Hi,
I am trying to implement custom loss using nn.Module. I have to train the model using multiple GPUs. My forward method of the custom loss takes the (labels, logits) as input. My question is, do I need to gather and concatenate the inputs i.e labels and as well as logits inside the forward method before actually calculating the loss?
Below is the basic skeleton of my custom loss.
def multigpu_gather(input, rank, world_size):
“”"
Gather all the tensors from all the processes and concatenate.
“”"
if world_size == 1:
return input
gather_list = [torch.empty_like(input) for _ in range(world_size)]
dist.all_gather(gather_list, input)
gather_list[rank] = input
output = torch.cat(gather_list, dim=0).contiguous()
return output
class CustomLoss(nn.Module):
def init(self, ignore_index, *args, **kwargs):
super().init(*args, **kwargs)
self.ignore_index = ignore_index
# Custom Losses
self.loss1 = Loss1()
self.loss2 = Loss2()
self.world_size = dist.get_world_size()
def forward(self, logits, labels, dynamic_w2):
# Question: DO I need to gather in multi GPU setting?
rank = dist.get_rank()
labels = multigpu_gather(labels, rank, self.world_size)

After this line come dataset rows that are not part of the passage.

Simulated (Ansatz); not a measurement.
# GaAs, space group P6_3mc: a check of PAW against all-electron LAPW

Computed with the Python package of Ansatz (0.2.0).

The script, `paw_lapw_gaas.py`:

logits = multigpu_gather(logits, rank, self.world_size)
# Loss1
loss = self.loss1(logits, labels) # another nn.Module class
# Loss 2
loss2 = self.loss2(logits, labels) # another nn.Module class
final_loss = loss1 + dynamic_w2 * loss2
return final_loss.mean()
And, in the training loop, I am calling loss.backward().
Could you please kindly help me understand this? Thanks in advance.
Best,
Bhavana